"United 93" was the first major motion picture about the 9/11 attacks and it is now available on DVD. This time, writer and director Paul Greengrass offers an even more vivid portrait of the passengers by introducing some family members.
The first major 9/11 movie, "United 93" got a lot of attention and inspired some controversy when it debuted at the Tribecca film festival in April. But, ultimately, it enjoyed box office success.
"I'm not sure that … if it was not my job to see this movie I would of gone," said The Early Show's movie contributor and People magazine editor at large, Jess Cagle. "I'm so glad I did, though, because it's really poetic and really well done. Unlike 'World Trade Center,' which just came out, this is a really unconventional Hollywood movie."
Among its atypical qualities are the unnamed characters and the reliance on improvised dialog.

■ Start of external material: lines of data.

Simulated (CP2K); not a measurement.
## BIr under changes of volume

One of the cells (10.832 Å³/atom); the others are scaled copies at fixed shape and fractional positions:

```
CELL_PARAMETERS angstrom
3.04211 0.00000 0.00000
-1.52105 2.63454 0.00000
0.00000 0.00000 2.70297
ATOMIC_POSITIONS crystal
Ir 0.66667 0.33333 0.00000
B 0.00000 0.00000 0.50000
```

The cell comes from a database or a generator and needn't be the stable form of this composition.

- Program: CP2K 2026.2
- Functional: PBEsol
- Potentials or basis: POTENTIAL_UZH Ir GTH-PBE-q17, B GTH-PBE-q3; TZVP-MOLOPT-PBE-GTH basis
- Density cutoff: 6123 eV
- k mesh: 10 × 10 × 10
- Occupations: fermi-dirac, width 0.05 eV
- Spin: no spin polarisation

Cagle said the DVD contains some important bonus features which shed more light on the heroic passengers who brought down United flight 93 rather than allow terrorists to crash into the nation's capitol. The film also shows how aviation officials dealt with the events of that terrible day.
Greengrass wanted to make sure he got the story right. He had people such as the Federal Aviation Administration national operations manager, Ben Sliney, to portray themselves in the film, but cooperation from families whose loved ones died on flight proved to be most crucial. Greengrass contacted each family individually, including Lori Guadagno who lost her brother, Richard.
"The initial reaction was to be protective," Guadagno said. Greengrass was "protective of our interests. He handled it with such honesty and dignity and integrity, and I could not think of anyone else I could have done — have done this picture."
One of the DVD's bonus features is footage from the first time actor Daniel Sauli met Richard Guadagno's family.
"It was an emotional thing. When I saw her parents walk in," Sauli said. "The way he looked at me, it all kind of crystallized that they had lost a son."
For people who lost loved ones in such a public way, it's the film's message that families want to share with the world.
"I think it's a real metaphorical story of how average people are put into circumstances so beyond their control, something so crazy and, yet, they are able to rise above that and the human spirit triumphs prevails," Lori Guadagno said.
Cagle said that a few more movies about 9/11 are set to come out. ABC is airing a series about the run up to 9/11 on Sunday, but no other major studio movies have been announced.